At one time or another, especially if you live in Detroit (or anywhere in southern California), you will have your car stolen. It happened to me twice in five weeks when I lived in a gorgeous river-front apartment in downtown Detroit during the early 1990's. Both times, the car was never recovered, and naturally my pocketbook suffered. Not only did I have to replace both vehicles and their contents, but my insurance sky-rocketed. Since the 1990's, auto theft has declined sharply, due in part to harsher penalties for the crime, and better technology, like vehicle tracking devices such as OnStar and LoJack.

But are technologies like LoJack, which typically draw their operating energy from a car's battery and electrical system, viable for use with electric and hybrid vehicles? Up until last week, the answer would have been a straightforward "no." Any accessory or device that isn't self-powered is likely to be overlooked by drivers of EVs and hybrids, because battery power is so crucial. But last week LoJack announced they would be releasing a self-powered version of their legendary anti-theft and tracking system as early as the first quarter of next year, specifically for the drivers of electric and hybrid vehicles. While this particular part of the vehicle market is relatively small right now, it's growing by leaps and bounds — just consider how many more Toyota Priuses you've seen on the road compared to just three years ago. Consider too that President Obama has called for a million EVs and hybrids to be in circulation right here in the States over the next five years, and suddenly what seemed like a niche market — accessories designed not to be a draw on the batteries of EVs — becomes a bigger chunk of the mainstream.
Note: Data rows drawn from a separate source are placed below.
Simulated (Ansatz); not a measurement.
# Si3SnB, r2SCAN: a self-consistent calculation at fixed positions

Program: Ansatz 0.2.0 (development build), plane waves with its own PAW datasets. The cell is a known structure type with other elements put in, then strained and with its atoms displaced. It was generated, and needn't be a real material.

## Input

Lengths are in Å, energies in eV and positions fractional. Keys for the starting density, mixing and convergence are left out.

 “As we looked to the future of the automotive market ... it was clear that there was a need for a new generation of aftermarket products that are self-powered and optimized for newer vehicles,” said Ronald V. Waters, LoJack Corporation’s President and Chief Executive Officer. “As we continue to diversify our business, the new power management protocol will have beneficial applications in future versions of all LoJack products.”